Skip to content

We've Moved to the AWS Docs! 🚀

This content has been updated and relocated to improve your experience. Please visit our new site for the latest version: AWS EKS Best Practices Guide on the AWS Docs

Bookmarks and links will continue to work, but we recommend updating them for faster access in the future.


Incident response and forensics

Your ability to react quickly to an incident can help minimize damage caused from a breach. Having a reliable alerting system that can warn you of suspicious behavior is the first step in a good incident response plan. When an incident does arise, you have to quickly decide whether to destroy and replace the effected container, or isolate and inspect the container. If you choose to isolate the container as part of a forensic investigation and root cause analysis, then the following set of activities should be followed:

Sample incident response plan

Identify the offending Pod and worker node

Your first course of action should be to isolate the damage. Start by identifying where the breach occurred and isolate that Pod and its node from the rest of the infrastructure.

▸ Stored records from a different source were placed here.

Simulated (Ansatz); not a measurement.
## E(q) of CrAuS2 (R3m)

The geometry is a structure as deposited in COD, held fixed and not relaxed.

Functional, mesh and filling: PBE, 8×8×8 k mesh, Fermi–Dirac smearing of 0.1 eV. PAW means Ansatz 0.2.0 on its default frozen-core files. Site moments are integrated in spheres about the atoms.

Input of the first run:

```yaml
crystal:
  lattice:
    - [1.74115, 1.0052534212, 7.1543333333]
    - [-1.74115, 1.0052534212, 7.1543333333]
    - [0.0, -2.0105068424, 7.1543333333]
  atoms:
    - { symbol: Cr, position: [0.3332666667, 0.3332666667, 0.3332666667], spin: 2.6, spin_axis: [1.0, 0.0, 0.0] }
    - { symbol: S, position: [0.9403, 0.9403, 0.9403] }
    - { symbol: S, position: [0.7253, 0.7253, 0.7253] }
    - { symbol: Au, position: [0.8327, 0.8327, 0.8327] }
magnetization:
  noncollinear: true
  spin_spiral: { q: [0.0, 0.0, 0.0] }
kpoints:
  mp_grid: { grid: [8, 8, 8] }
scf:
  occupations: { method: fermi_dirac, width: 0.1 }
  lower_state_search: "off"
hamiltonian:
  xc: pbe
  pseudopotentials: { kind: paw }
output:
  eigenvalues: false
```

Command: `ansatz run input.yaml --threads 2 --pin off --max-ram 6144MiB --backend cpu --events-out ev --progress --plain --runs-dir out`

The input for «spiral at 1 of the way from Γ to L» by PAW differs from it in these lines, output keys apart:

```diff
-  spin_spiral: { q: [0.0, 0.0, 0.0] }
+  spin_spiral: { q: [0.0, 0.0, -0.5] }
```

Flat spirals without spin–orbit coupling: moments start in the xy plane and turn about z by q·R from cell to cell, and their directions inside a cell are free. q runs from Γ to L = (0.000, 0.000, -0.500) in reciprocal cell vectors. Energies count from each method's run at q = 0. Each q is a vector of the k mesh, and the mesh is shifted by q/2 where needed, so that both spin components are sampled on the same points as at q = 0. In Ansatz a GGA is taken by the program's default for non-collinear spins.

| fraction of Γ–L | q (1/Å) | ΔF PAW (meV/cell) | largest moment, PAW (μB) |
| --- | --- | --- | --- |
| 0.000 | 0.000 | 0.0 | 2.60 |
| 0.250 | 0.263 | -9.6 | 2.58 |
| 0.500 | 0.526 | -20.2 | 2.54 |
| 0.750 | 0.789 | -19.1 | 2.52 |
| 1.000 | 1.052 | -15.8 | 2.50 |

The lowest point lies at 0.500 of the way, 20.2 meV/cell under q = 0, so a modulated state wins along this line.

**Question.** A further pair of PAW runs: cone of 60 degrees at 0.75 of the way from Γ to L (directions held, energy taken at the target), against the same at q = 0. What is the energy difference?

Identify the offending Pods and worker nodes using workload name

If you know the name and namespace of the offending pod, you can identify the worker node running the pod as follows:

kubectl get pods <name> --namespace <namespace> -o=jsonpath='{.spec.nodeName}{"\n"}'   

If a Workload Resource such as a Deployment has been compromised, it is likely that all the pods that are part of the workload resource are compromised. Use the following command to list all the pods of the Workload Resource and the nodes they are running on:

selector=$(kubectl get deployments <name> \
 --namespace <namespace> -o json | jq -j \
'.spec.selector.matchLabels | to_entries | .[] | "\(.key)=\(.value)"')

kubectl get pods --namespace <namespace> --selector=$selector \
-o json | jq -r '.items[] | "\(.metadata.name) \(.spec.nodeName)"'

The above command is for deployments. You can run the same command for other workload resources such as replicasets,, statefulsets, etc.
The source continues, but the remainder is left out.